Singapore envoy refutes China report on South China Sea

Republic did not raise dispute or arbitral tribunal ruling at NAM summit: Ambassador

Mr Stanley Loh, Singapore’s Ambassador to China.
Mr Stanley Loh, Singapore’s Ambassador to China. PHOTO: MINISTRY OF FOREIGN AFFAIRS

Singapore did not raise the South China Sea territorial dispute or a July arbitral tribunal ruling on the dispute at a recent multilateral summit in Venezuela, the Republic's Ambassador to China Stanley Loh said yesterday, in a letter refuting allegations made in a Chinese newspaper last week.

The actions and words attributed to Singapore are "false and unfounded", Mr Loh said in the letter about an article dated Sept 21 in the Chinese edition of the Global Times on the 17th Non-Aligned Movement (NAM) Summit.

The NAM was formed in 1961 by a grouping of newly-independent countries that did not want to take sides in the Cold War between the United States and the Soviet Union. It meets once every three years.

In its report, the Global Times said that at the meeting held on Venezuela's Margarita Island, Singapore insisted on adding contents that endorsed the Philippines' South China Sea arbitration case against China in a document that will guide the development of the grouping for the next three years.

Singapore had attempted to strengthen the contents on the South China Sea, said the newspaper which is linked to the Chinese Communist Party.


Quoting unnamed sources, it said "the Singapore representative was flustered and exasperated, and made sarcastic remarks" on the stance of countries that opposed strengthening the contents on the South China Sea.

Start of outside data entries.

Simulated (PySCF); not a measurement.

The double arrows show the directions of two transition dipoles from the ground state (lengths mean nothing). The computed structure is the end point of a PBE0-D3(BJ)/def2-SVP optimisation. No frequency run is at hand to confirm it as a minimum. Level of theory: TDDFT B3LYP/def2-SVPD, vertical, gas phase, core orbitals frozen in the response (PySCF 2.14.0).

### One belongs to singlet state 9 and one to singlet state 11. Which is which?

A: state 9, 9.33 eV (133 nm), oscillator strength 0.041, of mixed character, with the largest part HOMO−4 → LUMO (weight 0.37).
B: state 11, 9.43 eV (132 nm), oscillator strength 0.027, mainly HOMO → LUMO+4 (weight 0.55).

"The representative even used offensive words during the argument, and launched malicious attacks on the representatives of countries taking a fair position," the newspaper added.

Mr Loh, who described the report as "irresponsible" and "replete with fabrications and unfounded allegations with no regard for the facts", said Singapore is disappointed that such a report has been published.

He wrote to the Global Times yesterday to publish Singapore's rebuttal to its article but The Straits Times understands that it has not been published.

In his letter, the Singapore envoy said the proposal to update the South-east Asia paragraphs in the document was not done at the last minute nor by any single Asean country. Laos - as the current Asean chair - had conveyed the group's common position through a formal letter to Iran, the former NAM chairman, in July.

Yet, Venezuela, the current NAM chairman, had refused Asean's request to update the paragraphs related to the region.

This is a departure from the established practice in the NAM, which had always allowed for such regular updates without interference from NAM countries that did not belong to the region or external parties, Mr Loh said.

"The paragraphs on South-east Asia, including those referring to the South China Sea, have been part of the... document since 1992, and regularly updated based on the common position of the Asean countries," he added.

Contrary to what the Global Times had described, Singapore had adopted a "principled position" throughout and defended NAM principles and established practices, Mr Loh added.

During the meeting, Laos had protested on behalf of all 10 Asean countries to Venezuela "on its improper decision to reject Asean's updates".

It had also intervened in writing to the Venezuelan Foreign Minister after the meeting.

In that letter, Lao delegation leader Kham-Inh Khitchadeth expressed "deep regret" that the final document did not reflect current developments in the region with regard to the South China Sea.

"The question of South China Sea is a matter of vital interest for peace, stability, security and cooperation in South-east Asia," he added, and asked to put on record Asean's collective reservation that the relevant paragraph was not updated.